BOGOR, Indonesia — With its tree-lined streets, Dutch colonial buildings and soothing botanical gardens, the quaint West Java mountain town of Bogor hardly appears a hotbed of religious intolerance. Yet Bogor is on the front line of a national debate in Indonesia about religious freedom, amid an increase in discrimination and violent attacks against minority Christians and Islamic sects.
Andri Tambunan for The International Herald Tribune
A local Christian congregation, known as GKI Yasmin, has been closed since 2008.
The battle of Bogor centers on its mayor, Diani Budiarto, who for two years has ignored a Supreme Court order to reinstate a building permit he revoked in 2008 for a local Christian congregation, known as GKI Yasmin, and sealed off its church construction site.

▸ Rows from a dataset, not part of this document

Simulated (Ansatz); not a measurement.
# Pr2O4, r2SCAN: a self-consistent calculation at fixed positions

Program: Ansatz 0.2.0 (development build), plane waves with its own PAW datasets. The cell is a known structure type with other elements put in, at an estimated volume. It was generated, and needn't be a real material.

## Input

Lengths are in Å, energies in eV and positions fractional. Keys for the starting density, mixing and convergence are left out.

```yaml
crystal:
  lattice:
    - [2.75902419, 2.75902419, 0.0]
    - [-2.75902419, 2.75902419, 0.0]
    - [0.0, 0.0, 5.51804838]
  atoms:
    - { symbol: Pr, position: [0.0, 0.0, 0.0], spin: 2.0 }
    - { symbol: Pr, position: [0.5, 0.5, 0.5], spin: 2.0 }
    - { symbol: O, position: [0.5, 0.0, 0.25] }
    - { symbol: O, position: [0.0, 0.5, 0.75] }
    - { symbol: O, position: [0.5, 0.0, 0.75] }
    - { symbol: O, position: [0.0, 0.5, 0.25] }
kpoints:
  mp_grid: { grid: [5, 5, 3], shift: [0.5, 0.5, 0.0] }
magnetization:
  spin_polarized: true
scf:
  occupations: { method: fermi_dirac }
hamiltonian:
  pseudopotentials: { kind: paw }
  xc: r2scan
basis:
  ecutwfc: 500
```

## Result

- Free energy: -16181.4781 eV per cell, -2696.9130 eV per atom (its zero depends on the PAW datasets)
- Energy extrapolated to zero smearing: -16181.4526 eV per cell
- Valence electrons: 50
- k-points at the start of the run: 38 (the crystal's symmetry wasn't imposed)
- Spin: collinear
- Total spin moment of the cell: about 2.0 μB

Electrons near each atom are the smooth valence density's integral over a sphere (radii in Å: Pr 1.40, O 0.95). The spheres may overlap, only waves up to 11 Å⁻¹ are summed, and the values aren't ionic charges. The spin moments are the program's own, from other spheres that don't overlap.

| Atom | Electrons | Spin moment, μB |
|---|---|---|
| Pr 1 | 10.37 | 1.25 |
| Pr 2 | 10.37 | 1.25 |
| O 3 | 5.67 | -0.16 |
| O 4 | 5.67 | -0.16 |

The Yasmin case has drawn international attention, including from the Vatican, the United Nations and the U.S. State Department. However, Mr. Diani, who is Muslim, insists he is not discriminating against Christians, but only following national regulations on houses of worship. He said 8 of the 60 required signatures from local residents supporting the new church were forged.
“This is an issue of regulations,” Mr. Diani said in an interview. “It’s not a religious issue.”
But many analysts, Christian groups, and religious and human rights advocates say the issue is very much about religion, not just in Bogor but across Indonesia. They link it to the implementation of regional autonomy in 1999 as part of the country’s transition toward democracy after the late President Suharto’s three decades of highly centralized, authoritarian rule.